My co-editor, Ileana Baird, and I started thinking about this book in the summer of 2017, right after the conclusion of our seminar, “Things and Their Global Networks: Thing Theory, 15 Years Later,” organized at the Annual Meeting of the American Comparative Literature Association in Utrecht, the Netherlands. The goal of this three-day seminar was to investigate the relationship between human and nonhuman subjects in different historical and cultural contexts. The engaging discussions we had with the panelists during the conference inspired us to dwell more on material culture, specifically the material culture of the Arabian Peninsula, and to examine how local objects have helped define what we call “Arabia” and “Arabian” throughout the ages. This decision stemmed not only from our love for the local culture—both my co-editor and I live and work in Abu Dhabi, u.a.e.—but also from our interest in investigating the cultural significance of Arabia, a place strategically situated at the junction of three continents, at the crossroads of human civilizations.
As Bill Brown posits, we may find in things “not just the physical determinants of our imaginative life but also the congealed facts and fantasies of a culture.” 1 Therefore, the main focus of this book is to examine the role played by objects in creating regional and local identities. Not only do local objects, such as pearls, frankincense, and al-Sadu weaving, create a distinctive “Arabian” identity throughout history; the Western world’s fictional encounters with the things of Arabia have also led to often stereotyped and inaccurate representations of the place. Archeological, historical, ethnographical, anthropological, literary, and art-related readings offered by our contributors demonstrate how objects are at the center of a community’s representation of its own cultural place and of the way this image is assembled globally, in the collective imaginary. The multidisciplinary nature of this collection allows, thus, for an exploration of Arabia’s things from a variety of perspectives that can provide, we hope, a better understanding of its unique contribution to the world heritage.

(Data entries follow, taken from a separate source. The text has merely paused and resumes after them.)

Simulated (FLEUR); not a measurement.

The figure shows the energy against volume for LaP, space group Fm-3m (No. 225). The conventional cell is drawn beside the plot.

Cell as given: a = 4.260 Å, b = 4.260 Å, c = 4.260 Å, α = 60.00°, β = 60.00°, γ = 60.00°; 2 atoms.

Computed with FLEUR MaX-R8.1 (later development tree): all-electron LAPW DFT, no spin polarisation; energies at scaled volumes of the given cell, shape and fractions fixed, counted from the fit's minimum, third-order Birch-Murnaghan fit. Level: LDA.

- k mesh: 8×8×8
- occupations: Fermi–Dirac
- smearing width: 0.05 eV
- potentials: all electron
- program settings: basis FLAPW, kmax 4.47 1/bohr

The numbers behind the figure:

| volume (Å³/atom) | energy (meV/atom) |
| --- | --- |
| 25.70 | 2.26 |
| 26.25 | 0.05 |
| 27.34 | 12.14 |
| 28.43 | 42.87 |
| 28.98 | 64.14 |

A recent archeological exhibition from the region, Roads of Arabia: The Archeological Treasures of Saudi Arabia, has been another pivotal moment that triggered our interest in the material culture of the region. First inaugurated at the Louvre Museum in Paris in 2010, it has since travelled across the world and has been exhibited in fifteen museums, attracting more than five million visitors so far. Covering a wide historical period, the exhibition starts from prehistoric Arabia and demonstrates the presence of ancient human settlements in the region dating as far back as 7,000 b.c. The maritime and caravan routes of the Arabian Peninsula, as well as its pilgrimage roads and modern highways are the other focal points of this exhibition. The hundreds of artifacts displayed include Neolithic steles and statues, wall paintings, vases, jewelry, tombstones, keys to Ka’ba, maps, and Qur’ānic inscriptions. Thus, this exhibition has helped change common perceptions about the area, revealing its rich historical and cultural heritage. As Jean-Luc Martinez, the President-Director of Musée du Louvre, explains, Roads of Arabia has demonstrated that the Peninsula “has always been a fertile ground for human encounters and artistic expressions.”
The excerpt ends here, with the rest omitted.